Karachi, July 2, 2025 – The Pakistani rupee came under renewed pressure on Wednesday, closing at PKR 283.95 against the US dollar in the interbank foreign exchange market.
The local unit lost 19 paisas from the previous closing of PKR 283.76 on June 30, as the market reopened after a bank holiday.
Currency dealers and analysts attributed the weakness in the rupee to higher dollar demand, particularly from importers and corporate entities settling payments at the start of the new fiscal year 2025-26. The interbank market witnessed increased volatility as traders adjusted to policy and tariff changes introduced in the federal budget.
The State Bank of Pakistan (SBP) had declared July 1, 2025, a bank holiday, which led to a backlog in foreign exchange transactions. This backlog, combined with the surge in dollar demand for new import orders, created temporary pressure on the rupee.
Experts noted that the release of fresh trade data by the Pakistan Bureau of Statistics (PBS) also influenced sentiment. The figures revealed that importers had delayed new shipments in anticipation of revised tariff structures, including the removal of regulatory and additional customs duties. These changes came into effect on July 1, resulting in a reshuffling of trade flows.
Despite the day’s decline, market insiders expressed cautious optimism about the rupee’s near-term outlook. They pointed to potential inflows from workers’ remittances and export earnings that could help stabilize the local currency. “We expect the rupee to regain footing in the coming sessions as inward remittances and export receipts pick up,” one analyst said.

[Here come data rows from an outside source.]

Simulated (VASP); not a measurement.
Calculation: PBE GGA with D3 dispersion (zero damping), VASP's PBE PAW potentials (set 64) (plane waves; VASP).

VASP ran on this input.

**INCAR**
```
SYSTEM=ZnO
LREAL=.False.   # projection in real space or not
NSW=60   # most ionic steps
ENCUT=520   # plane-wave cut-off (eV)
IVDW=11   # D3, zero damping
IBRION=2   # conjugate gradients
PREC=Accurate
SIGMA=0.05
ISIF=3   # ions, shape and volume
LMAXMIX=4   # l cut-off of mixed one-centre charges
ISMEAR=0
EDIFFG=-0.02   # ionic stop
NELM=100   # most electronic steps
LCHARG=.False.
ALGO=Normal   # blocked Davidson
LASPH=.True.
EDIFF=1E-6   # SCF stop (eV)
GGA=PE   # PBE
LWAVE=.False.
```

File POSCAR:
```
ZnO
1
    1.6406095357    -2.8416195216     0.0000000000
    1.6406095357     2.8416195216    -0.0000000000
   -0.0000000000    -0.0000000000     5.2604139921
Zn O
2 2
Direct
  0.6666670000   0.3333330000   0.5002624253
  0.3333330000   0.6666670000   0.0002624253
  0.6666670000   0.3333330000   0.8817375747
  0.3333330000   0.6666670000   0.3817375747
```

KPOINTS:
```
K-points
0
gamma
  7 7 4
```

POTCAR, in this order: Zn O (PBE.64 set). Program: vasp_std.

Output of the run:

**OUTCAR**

In June 2025, Pakistan’s import bill declined by 7.08%, falling to $4.87 billion from $5.24 billion in May. This reduction may ease some of the demand-side pressure on the dollar, thereby supporting the rupee in the interbank market going forward.
As the fiscal year unfolds, traders and investors will closely monitor the balance between supply and demand in the interbank market, as well as the SBP’s policy stance, to gauge the direction of the rupee-dollar exchange rate.